Another example is the government's commitment to immediately provide municipalities with full relief from the portion of the goods and services tax they now pay. The government is also prepared to work with the provinces to find a way to help finance some of their most critical needs, which have to do with municipal infrastructures throughout the country.
The people were impressed to see that we were not willing to wait two months, until the next budget or the next election, to make good on our promises. The Prime Minister said, “Start counting now, the money has started to come in as of February 1”. These are not merely promises, they are commitments already being acted on. The people were very impressed with how our Prime Minister and our government were working.

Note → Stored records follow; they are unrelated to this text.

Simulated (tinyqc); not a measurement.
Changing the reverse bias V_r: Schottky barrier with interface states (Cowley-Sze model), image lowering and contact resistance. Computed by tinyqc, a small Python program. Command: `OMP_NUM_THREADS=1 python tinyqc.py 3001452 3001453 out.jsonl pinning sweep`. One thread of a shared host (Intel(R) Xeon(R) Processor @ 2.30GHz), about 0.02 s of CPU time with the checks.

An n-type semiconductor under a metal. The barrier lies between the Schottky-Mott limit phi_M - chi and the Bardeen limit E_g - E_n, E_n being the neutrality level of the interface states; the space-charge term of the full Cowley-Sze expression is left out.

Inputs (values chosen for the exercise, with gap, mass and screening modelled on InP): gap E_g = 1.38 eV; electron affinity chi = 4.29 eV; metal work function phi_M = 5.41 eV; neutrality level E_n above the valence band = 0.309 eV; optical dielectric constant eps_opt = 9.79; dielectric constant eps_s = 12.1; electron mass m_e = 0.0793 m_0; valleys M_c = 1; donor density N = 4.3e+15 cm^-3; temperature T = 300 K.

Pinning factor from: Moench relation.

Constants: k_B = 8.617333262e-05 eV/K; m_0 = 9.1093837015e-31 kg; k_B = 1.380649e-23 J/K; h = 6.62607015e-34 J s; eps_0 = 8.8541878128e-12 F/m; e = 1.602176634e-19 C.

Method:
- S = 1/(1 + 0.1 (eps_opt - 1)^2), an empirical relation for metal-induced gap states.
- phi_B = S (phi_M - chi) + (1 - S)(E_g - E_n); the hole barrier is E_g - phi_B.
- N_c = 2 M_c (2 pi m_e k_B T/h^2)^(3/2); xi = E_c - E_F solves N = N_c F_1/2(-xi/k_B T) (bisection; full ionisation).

Also, they were thrilled with some of the measures affecting young people, including the increased access to registered education savings plan, particularly for poorer Canadians, and also the modernized Canada Student Loans program for the less fortunate students.
Companies that are part of the social economy were a special focus of the Speech from the Throne. This is the first time, I think, in the history of Canada or one of its provinces, that the emerging social economy sector has received so much attention.
Aide domestique in northeast Montreal is an agency that employs dozens of people. In the Montreal east area, services are offered to seniors and people who sometimes rely on not-for-profit agencies. There are 11 similar agencies in Montreal that employ some 500 people. There are 103 of them in Quebec in the social economy field, in several sectors.
This is very important for the harmonious functioning of our society and our community. They work with seniors, young children and families. They work for NPOs or cooperatives, and, according to the Speech from the Throne, they can benefit from measures comparable to those available to small businesses. This represents considerable progress and much-deserved recognition of all those who are continually working hard for the well-being of our society.
We welcome our Prime Minister's commitments with respect to sustainable development and the environment. All these commitments cannot be listed in a few short minutes. However, we must highlight those that, in our view, are key to the future; we are talking about sustainable development and the environment.
In the Speech from the Throne, an entire series of measures was announced. We will go beyond Kyoto—
Some hon. members: Oh, oh.
Hon. Yvon Charbonneau: For the eternal skeptics in the recesses of this House who say that the government hesitates when it comes to respecting its commitments to the Kyoto protocol, the Prime Minister said we will go beyond Kyoto. These are firm measures.
The Prime Minister also said we would not just hold forth on the international stage and participate in protocols and major agreements; we will start by putting our own house in order. That is a sincere promise, not just a general statement.
We are going to undertake a 10-year, $3.5 billion program to clean up contaminated sites. The Commissioner of the Environment and Sustainable Development has been recommending for years that the government take the initiative; now it has. Firm commitments have been made.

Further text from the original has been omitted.